Public ~ Event
Festival/Performance

Street/Coincidence
Invitation/Exhibition
Cityscape/Skateboarding
Play/Competition

Public ~ Space
Park/Landscape
Circulation/Navigation
Mapping/Networking
Landmarks/Centers
FESTIVAL/PERFORMANCE
Roskilde, Mud Boots

Roskilde
Denmark • July 5th-8th 2007


80,000 pairs of rubber boots came together for four days of music in Roskilde this year. The giant music festival takes place in one of the oldest cities in Denmark, just a short train ride outside of Copenhagen. I got there for just the last day—Sunday—so the rain had stopped and the sun almost came out. The bands were great but it was the people and architecture that had me. I was consumed by the micro-urban bustle and life expressed by the cultural snapshot of my generation. Not just music—film, food, dance, architecture, design, fashion are used to express the communal ideas. You are paying for the creativity of the planning, curation and choreography.

Sculptural furniture, rendezvous pavilions, vendor shacks and tents with food, drinks, clothes and other experiences, and stages of course. It was well organized without losing its spontaneity. There was never a line for anything. Quick trips to the bathroom and easy access to good healthy food and beer made the crowd very happy.

I tried here to pick a selection of photographs that capture people and design together in any which way. This is not about juxtaposition or relationships, it is about being a part of something as a person, a user, a feeler. It is not passive. Everyone is a performer in communication, in community.

Roskilde, Main Stage 2007
Roskilde, Slings, Furniture
Roskilde Rendevous Pavilion Roskilde, Rendevous Pavilion
Roskilde, Picnic Canopy
Roskilde, Chapel Roskilde, Tent Structure
Roskilde, Tent Area Roskilde, Tent Grounds
Roskilde, Furniture Roskilde, Furniture
Roskilde, Fashion Roskilde. Stepping Stones
Michael, Frokost May 17th Oslo

"Gratulerer med dagen."

The May 17h celebrations in Oslo were huge. A breakfast feast started the day off right. Ane and Michael hosted the 'frokost' at their place. Architecture students were in attendance to give toast to tradition and friendship with Norway I guess you could say. Everyone wishes each other happy birthday with a 'gratulerer med dagen.'

The Parade is a big part of celebrating independence, everyone gets a chance to strut their stuff in the streets and parks. The women wear traditional dresses from their home towns and the men don suits with ties, occasionally you see some in short pants with lacey wool socks, a little black ball cap like lid and a knife on the belt for show. The Royal Family stands there on the balcony and waves to everyone, all day.

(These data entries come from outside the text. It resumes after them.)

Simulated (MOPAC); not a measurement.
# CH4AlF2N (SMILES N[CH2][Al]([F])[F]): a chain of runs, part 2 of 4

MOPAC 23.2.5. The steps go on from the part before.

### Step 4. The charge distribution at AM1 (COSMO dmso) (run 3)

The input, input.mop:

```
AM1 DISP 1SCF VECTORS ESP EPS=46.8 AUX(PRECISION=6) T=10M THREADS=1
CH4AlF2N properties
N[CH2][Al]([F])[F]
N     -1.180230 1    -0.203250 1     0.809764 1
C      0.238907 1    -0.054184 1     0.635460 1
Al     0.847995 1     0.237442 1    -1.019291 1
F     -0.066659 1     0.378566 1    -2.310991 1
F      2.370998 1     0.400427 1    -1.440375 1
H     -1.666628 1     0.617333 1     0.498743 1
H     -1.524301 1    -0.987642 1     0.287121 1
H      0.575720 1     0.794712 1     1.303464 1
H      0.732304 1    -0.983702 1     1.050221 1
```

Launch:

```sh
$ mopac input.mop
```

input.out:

May 17th Parade, Father and Son Traditional Norwegian Dress
17. Mai for Alle,
Kubaparken • Grünerløkka, Oslo

Put on by S.O.S. Rasisme, the idea is to celebrate the diversity of Oslo and acknowledge the multi-ethnic population. It was a young but diverse crowd with some really great music. Tons of people were in the park grilling and drinking. May 27th is really just a huge public party. My apartment looks out onto the festival as you can see to the right and in the videos.
The Carnival Booth, Shut
There is something nice about the presence of a booth all shut up for the evening. It's on the opposite schedule of a trundle-bed, the contents get tucked away neatly for the night. It looks like a envelope folded up ready to go. One aspect of the festival is that it can be nomadic. In this case the container might serve multiple festivals and uses throughout the year.

The park becomes like a temporary mobile home facility while it provides a place for the carnival to take place. The physical context is somewhat inconsequential here, you loose most of the ground as the figure—the carnival—occupies the park. The carnival is a temporary inhabitant on an otherwise complete and sustainable public realm. It amplifies a certain aspect of the location for a brief amount of time. Its presence is spontaneous and hard to resist.

Public space here provides for the event to occupy it. Variety is what provides for the public interest. Not just the variety of this one space, but the simultaneous variety within the various parks and festivals of the city happening on any given day.
Carnival Booth Shut
The Amphitheater, Shut

It's amazing what a little sunshine and some moveable benches can do. Here, the stage remains a focal point of the park by framing an outdoor room. In this room the public is free to improvise on its use during days that its function is not being fulfilled by a concert.

Other rooms in the park were more or less defined by their form or a feature or both. Their was a formal parisian garden and fountain, a stream with a path, a pond; in most cases the feature conformed to the location, sited according to the landscape or it was an existing part of the landscape itself. Lots of landscape in there.

What I think is happening here is the only rule that is written is that of the landscape, the architecture accepts this because it has to. The site or context is so integral to the program that it cannot be superimposed, the program must be woven into it. In any case I think an amphitheater in a public place ought to be a nice place to be whether there is a performance happening or not.
Stage Shut
Deflated Carnival Ride, Oslo The Carnival in the City

As the maintenance crew was disassembling this carnival in Grünerløkka. There were a number of interesting relationships revealed between the permanent park infrastructure and the temporary architecture.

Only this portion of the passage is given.